Global Carbon Budget 2018

05 December 2018

Earth System Science Data announces the publication of the Global Carbon Budget. An international team of more than 70 authors from dozens of institutions around the world analysed observations and models to compile an accurate account and projection of global carbon sources and sinks for the calendar year 2017. Prepared, submitted, and reviewed under ESSD's "living data" process (involving nine separate reviews of three versions over two years), these annual budgets provide up-to-date assessments of CO2 emissions and their redistribution among ocean, land, and atmosphere. As an outcome of an open transparent community-based initiative managed by the Global Carbon Project, the annual carbon budgets represent excellent matches to ESSD's mandate to publish openly shared, freely available data products.

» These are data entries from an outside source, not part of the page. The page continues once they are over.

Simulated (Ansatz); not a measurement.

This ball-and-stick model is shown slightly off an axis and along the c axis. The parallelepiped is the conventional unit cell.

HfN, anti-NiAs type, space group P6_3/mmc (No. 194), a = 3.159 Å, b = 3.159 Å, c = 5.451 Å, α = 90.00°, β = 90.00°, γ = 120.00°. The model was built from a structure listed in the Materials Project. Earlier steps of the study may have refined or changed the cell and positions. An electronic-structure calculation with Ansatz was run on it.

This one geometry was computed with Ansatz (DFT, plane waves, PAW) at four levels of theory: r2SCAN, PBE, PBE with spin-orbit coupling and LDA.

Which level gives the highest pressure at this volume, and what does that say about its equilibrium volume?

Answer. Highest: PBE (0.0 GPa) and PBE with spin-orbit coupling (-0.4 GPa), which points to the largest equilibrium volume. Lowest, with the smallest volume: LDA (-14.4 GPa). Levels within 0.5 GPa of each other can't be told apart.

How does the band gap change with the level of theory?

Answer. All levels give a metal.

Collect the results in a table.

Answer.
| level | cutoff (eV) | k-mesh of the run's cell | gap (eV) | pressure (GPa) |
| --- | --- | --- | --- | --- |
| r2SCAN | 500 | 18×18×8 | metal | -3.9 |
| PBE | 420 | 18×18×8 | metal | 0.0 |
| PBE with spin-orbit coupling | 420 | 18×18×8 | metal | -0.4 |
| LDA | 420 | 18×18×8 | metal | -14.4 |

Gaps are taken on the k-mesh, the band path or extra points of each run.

This 2018 version of the Global Carbon Budget published in ESSD alerts us to a stark reality. Global CO2 emissions increased by 1.6 % from 2016 to 2017 and will likely increase by at least that amount again in 2018. Assuming that ocean and land sinks sustain their recent response to increasing emissions – the publication describes these sinks in detail – atmospheric CO2 concentrations will continue to rise in 2018. This careful account, accompanied at every step by quantitative expressions of uncertainty, and these well-documented trends should prove informative and relevant for researchers, policy makers, businesses, journalists, and alert global citizens.

ESSD, a Copernicus Publications open-access data journal produced since 2009, has now published several sequential versions of the Global Carbon Budget along with a rich array of other well-described free and open datasets. Readers and users will find recent products on global fires monitored from satellites, global sea level monitored by tide gauges and satellites, regional vegetation patterns around Lake Tana in Ethiopia or in northeast China, hydrometeorological datasets from many mountain regions, historical records of global fertilizer applications, precise locations and intensities of earthquakes or flash floods, etc. Like the annual carbon budgets, these data products come with detailed data descriptions, ready for subsequent analysis or model verification. ESSD serves a wide community of researchers and data providers.


The annual update of the global carbon budget is produced by the Global Carbon Project and was started in 2006. This is the 7th update of the global carbon budget published by ESSD in the living data format:

Le Quéré, C., Andrew, R. M., Friedlingstein, P., Sitch, S., Hauck, J., Pongratz, J., Pickers, P. A., Korsbakken, J. I., Peters, G. P., Canadell, J. G., Arneth, A., Arora, V. K., Barbero, L., Bastos, A., Bopp, L., Chevallier, F., Chini, L. P., Ciais, P., Doney, S. C., Gkritzalis, T., Goll, D. S., Harris, I., Haverd, V., Hoffman, F. M., Hoppema, M., Houghton, R. A., Hurtt, G., Ilyina, T., Jain, A. K., Johannessen, T., Jones, C. D., Kato, E., Keeling, R. F., Klein Goldewijk, K., Landschützer, P., Lefèvre, N., Lienert, S., Liu, Z., Lombardozzi, D., Metzl, N., Munro, D. R., Nabel, J. E. M. S., Nakaoka, S., Neill, C., Olsen, A., Ono, T., Patra, P., Peregon, A., Peters, W., Peylin, P., Pfeil, B., Pierrot, D., Poulter, B., Rehder, G., Resplandy, L., Robertson, E., Rocher, M., Rödenbeck, C., Schuster, U., Schwinger, J., Séférian, R., Skjelvan, I., Steinhoff, T., Sutton, A., Tans, P. P., Tian, H., Tilbrook, B., Tubiello, F. N., van der Laan-Luijkx, I. T., van der Werf, G. R., Viovy, N., Walker, A. P., Wiltshire, A. J., Wright, R., Zaehle, S., and Zheng, B.: Global Carbon Budget 2018, Earth Syst. Sci. Data, 10, 2141–2194, https://doi.org/10.5194/essd-10-2141-2018, 2018.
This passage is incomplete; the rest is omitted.